Can you get and post a picture of it? It *might* be one of the zillion varieties of oak.
Celia Revel wrote:I've searched the main tree id sites, and come up with noting. This tree our neighbor has has got to be a permaculture tree, but I have no idea what. It takes drought and summer heat, sends seedlings all over the place. Grows fast. I don't think it sheds its leaves. It is the weirdest thing. It has two types of leaves on the same tree. One leaf is oval, and the other leaf looks exactly the same, but it has lobes, different numbers depending on I don't know what. The leaves are not shiny but kind of velvety, and the bark is silvery. It doesn't look like anything from around here.
Just the description of the leaves makes me think of sassafras, but we really need pictures as Topher says. If it is sasafrass you should notice a really nice smell from the crushed leaves (used in gumbo) and definitely a 'sasafrass' smell from the roots.
The first one is a close up of the variable leaves. Note how some are lobed and others are not. The second one is an overall view of the tree as a whole. The bark is silvery.
I hope these appear.
Celia Revel wrote:Ok, at least the second one showed up. The one that says photobucket on it. I guess you have to use the URL button, not the Img button to link to pictures. Thanks for your patience.

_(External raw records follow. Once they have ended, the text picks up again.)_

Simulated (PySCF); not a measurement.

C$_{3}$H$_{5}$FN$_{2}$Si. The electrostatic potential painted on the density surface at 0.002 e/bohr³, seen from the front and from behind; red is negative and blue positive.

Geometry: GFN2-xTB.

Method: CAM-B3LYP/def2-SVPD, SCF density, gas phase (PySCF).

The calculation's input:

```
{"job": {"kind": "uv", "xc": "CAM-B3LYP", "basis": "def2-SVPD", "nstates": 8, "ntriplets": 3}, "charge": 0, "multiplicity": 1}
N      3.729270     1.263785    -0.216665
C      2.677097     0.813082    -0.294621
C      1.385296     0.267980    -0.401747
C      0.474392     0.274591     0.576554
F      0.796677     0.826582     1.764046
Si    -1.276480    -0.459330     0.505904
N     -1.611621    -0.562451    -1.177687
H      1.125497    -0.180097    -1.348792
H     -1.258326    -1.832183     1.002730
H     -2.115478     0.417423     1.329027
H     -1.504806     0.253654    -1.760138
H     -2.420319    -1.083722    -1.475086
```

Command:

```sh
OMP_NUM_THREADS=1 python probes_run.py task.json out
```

Celia, After opening the reply box, you can use the 'attachment' button at the bottom of the reply box (to the right of the options button0. Then you can post the picture right with your reply and don't need a link.
Celia Revel wrote:Mystery solved. After much searching, I have found that even though this has the distinctive marks of a sassafras tree, it is indeed not a sassafras. Apparently there is an imposter out there called the paper mulberry. It is native to Asia, a pioneer species, and considered invasive in some areas. I knew this had all the markings of permaculture.
I had doubts about the sassafras ID. My yard has sassafras as a chop and drop weed and, although the leaves are similar, they did not look quite right. I've also never seen a sassafras nearly that big, as far as I can recall.